Yellowknife (Jan 28/02) - Fred Sangris is a community negotiator with the Treaty 8 Yellowknives Dene. He says it is time for the Akaitcho people to seize their own destiny and map out their future.

Where did the Akaitcho name come from?

Akaitcho was a well-known leader in the early 1800s. He's buried in the south islands. Akaitcho was well known because he was a warrior chief. He was the grand chief of our people, protecting both the person and the land they inhabited.

He met people like Sir John Franklin and Alexander Mackenzie. He guided them. He saved people when they got in trouble, and in return he was rewarded with muskets and gunpowder. He became an important person in the fur trade. You couldn't get by without dealing with Akaitcho.

Akaitcho had seven wives. He wanted them to take him to the mouth of the Yellowknife River to be buried when he died.

They made a sled and pulled him from the East Arm down as far as Wool Bay. There, the ducks were flying -- a sure sign of spring. So he couldn't make it to the mouth of the river because the ice was breaking. They took him to the island. There he was buried. The Weledeh people called the island Akaitcho Island.

And why was the name taken on by Treaty 8?

FS: The elders, during a workshop in Lutsel K'e in the early 1990s, took his name, and the land was recognized as Akaitcho territory.

I may be a Yellowknives Dene or a Lutsel K'e Dene, but we're all Akaitcho people. We speak mainly Weledeh, a mix of Chipewyan and Dogrib, Dogrib and Chipewyan.

What are the Akaitcho communities today?

Deninu Koe, Lutsel K'e, Dettah and Ndilo, with a little over 2,000 people in total.

Over time settlements grew at Wool Bay, Dettah, and a camping place on the tip of this island (Latham).

We were the only ones living here until the 1930s.

Then gold was discovered in Alaska and prospectors came up this way.

Old lady Lyda Crooked Hand -- while she was picking berries with the other women ladies -- found a gold nugget lying around. The old ladies giggled at the rock.

Old Lady Crooked Hand took the nugget home. One day a prospector stopped in Dettah and had a meal in Old Lady's home and he noticed the nugget on the stove. He asked her about the nugget and he asked so many questions she said gave it to him.

He looked at it and asked what she wanted in return. She said a stove pipe and stove. She got it and a year later he discovered gold in the area that became Giant Mine.

Who was the prospector?

FS: I don't remember his name, it could be Johnny Baker.

Soon after that gold rush started. And at the protest of the Dene, they still went ahead. Chief Drygeese intercepted prospectors at Walsh Lake in 1930, and he told them they couldn't continue looking for minerals and had to leave. They left and were escorted to Fort Resolution.

The Dene used to hunt all over the place here.

There was a settlement at Burwash, named after a big spruce tree.

Those people told Weledeh people that no one should build on the left side of the lake because it is the most important habitat, and if one person built a house there the animals would move away.

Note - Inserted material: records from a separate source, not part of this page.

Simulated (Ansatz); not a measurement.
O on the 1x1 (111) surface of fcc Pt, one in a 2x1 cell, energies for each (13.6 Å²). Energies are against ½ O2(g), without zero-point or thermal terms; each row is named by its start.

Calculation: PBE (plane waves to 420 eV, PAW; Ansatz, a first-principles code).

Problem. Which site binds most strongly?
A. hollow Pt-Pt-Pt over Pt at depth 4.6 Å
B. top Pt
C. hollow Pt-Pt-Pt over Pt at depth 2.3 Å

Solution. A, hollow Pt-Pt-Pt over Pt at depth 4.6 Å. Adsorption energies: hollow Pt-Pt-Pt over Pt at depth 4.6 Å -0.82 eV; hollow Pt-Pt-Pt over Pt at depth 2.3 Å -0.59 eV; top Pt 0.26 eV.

Eventually the town slowly built up because DIAND (Department of Indian and Northern Affairs) gave them the right. The mines continued and our people didn't work there.

Did anything good come out of development in your backyard?

The settlement across the river was good because we didn't have to travel to Rae or Hay River or Lake Athabasca to get supplies

We co-existed.

Since 1973 we've been talking about land settlement, not a land claim, because we aren't claiming land.

The Dene want to live in their homeland in peaceful co-existence with exclusive rights to lands they choose. We want to look after our own affairs. We want our own citizenship and governance as they had been for the last 1,000 year.

Right now we are working on treaty relationships. 100 years ago we signed Treaty 8 at Fort Resolution.

According to chiefs at the time, the treaty is not about surrendering land but about co-existing. So the Akaitcho Dene were a nation and the Crown represented another nation, and the two nations made an agreement.

Today, 100 years later, we're still honouring it. But the treaty has not been implemented on the government's side.

We abide by it because the Dene keep their word. Those who write on paper don't keep their word, and now there are two versions of the treaty. One with surrender and the other one without.

In 1973, in the Paullette case, the judge said the Dene have not surrendered their lands. The Crown still has to fulfil those treaties.

If other people think Indians are getting subsidies, nothing is free. Our lands, resources and taxes are taken in exchange for our being looked after. We have paid with our land.

The treaty is still valid and that is why the Akaitcho are working on treaty implementation arrangements not a comprehensive claim.

What is the difference?

Comprehensive gives you a large tract of land in exchange for surrendering other lands. On top of that you're not given governance arrangements. In that, at the end of the day, DIAND has the last say in governance. The minister has the last say on disagreements in bands. For the Akaitcho people that is not good.

At the end of the day the Akaitcho will have a constitution of their own for their own constituents.

Tell me a bit about the Akaitcho Dene land settlement?

In 1991, the Dogrib and Yellowknives decided to part and the Dogrib went for a comprehensive claim. In the early 1990s, the Akaitcho chiefs got together and held a meeting to join forces.

In July 2000, in Fort Resolution, for our 100-year treaty celebration, we signed the framework agreement. That agreement set the stage for negotiations. We signed the interim measures agreement last June. The next step is implementing those measures.

We hope to finish in the next three years.

Can we talk a little about boundaries?

There has to be a boundary between the Akaitcho and the Dogrib. The Dogrib claim large tracts of land that do not belong to them. The Akaitcho always had villages here and named lakes and rivers for thousands of years.

What's the sticking point over the boundary?

With each having their own claim there is going to be management boards for things like land and wildlife. What's happening is that the Akaitcho are not happy with someone else's management boards overseeing their territory. The Akaitcho are going to set up their own boards. When you have two interests on the same land it's going to cause problems. That's why we need a boundary, so the Dogrib and Akaitcho can have their own boards governing their own land.

What land do the Dogrib want as a settlement area?

The Dogrib claim all of the North Slave region. The Yellowknives have occupied the North Slave, and Lutsel K'e is not comfortable with the Dogrib across the lake.

So, once you resolve the land settlement, what changes?

Once our treaty is in place we can move with other governments into the future. We will become a part of Canada as a new nationhood with authority that will give us comfort. Our future will be secured.